Price action last week in the charts of three bellwethers suggests that this year’s ‘October surprise’ could arrive right on schedule and that it could be a doozy. The first shows the dollar’s so-far shallow correction off a minor Hidden Pivot rally target. This portends yet more strength, threatening to turn Powell’s tightening regime into a globally ruinous debt deflation. Second, rates on the 30-Year Bond topped at 4.81%, precisely matching the prediction featured here last week. And now let me add this detail: If yields pop above 4.81%, they should be presumed headed for exactly 4.98%, a top that I regard as very unlikely to be surpassed. Interest rates presumably would fall thereafter — for a long, long time — discounting a weakening economy bound for, if not depression, then at least a very severe and prolonged recession. Don’t expect falling rates to stimulate economic growth, since asset values will be falling even more steeply. That means rates will actually be rising in real terms, as occurred during the nearly fatal debt deflation of 2007-08.
One of the updated charts packed quite a surprise: NYMEX Crude. We’ve been quite bullish on oil since early this year, when quotes were lingering around $72/barrel. However, the rally turned unusually steep in May and hit a high last week at 95.03 that fell a few dollars shy of a $98 target we’d been using as a minimum upside objective. This prompted a look at a longer-term chart. Lo, the weekly bars imply an impending run-up to $117 a barrel. Moreover, last week’s decisive move through the pattern’s Hidden Pivot midpoint at 90.67 implies that a surge to $117 is no worse than an even-money bet. Could this mean that a long-anticipated war in the Middle East is about to break about? Regardless, if the price of oil is in fact bound for $117, something world-shaking is about to occur.
October the month of Halloween, Harry Potter, hobgoblins and Black Pope Vatican See.
When markets break outside their normal range, they tell us something re capital preservation, worth noting for our positions.
In the case of $USD, target + 52 % from 106.908 to 162, Normal Risk to 103.7, they tell us Cash is King.

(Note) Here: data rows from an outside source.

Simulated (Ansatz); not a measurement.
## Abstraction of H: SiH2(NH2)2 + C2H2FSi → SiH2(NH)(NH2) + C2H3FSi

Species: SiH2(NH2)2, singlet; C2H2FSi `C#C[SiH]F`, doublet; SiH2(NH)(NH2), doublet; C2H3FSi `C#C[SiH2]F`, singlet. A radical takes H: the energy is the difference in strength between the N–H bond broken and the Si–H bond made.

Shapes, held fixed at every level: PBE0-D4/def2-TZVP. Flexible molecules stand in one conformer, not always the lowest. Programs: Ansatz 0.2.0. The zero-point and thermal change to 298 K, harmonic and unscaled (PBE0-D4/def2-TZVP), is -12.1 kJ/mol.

$TYX target + 54 % from 4.8386% to 7.4 % tells us credit tightening to new highs may attempt to balance our economy by repossessing debtors, seizing litigants with 87,000 armed IRS agents and 240,000 DHS agents.
$WTIC Target + 62 % from 88.46 to 143.01, Normal Risk to 83.6 suggests inflation accelerating for now.
The counter-intuitive wild card is GLD’s inside target of – 5 % from 170.08 to 161, Normal Risk to 185.39.
Watched targets can require exceptional patience.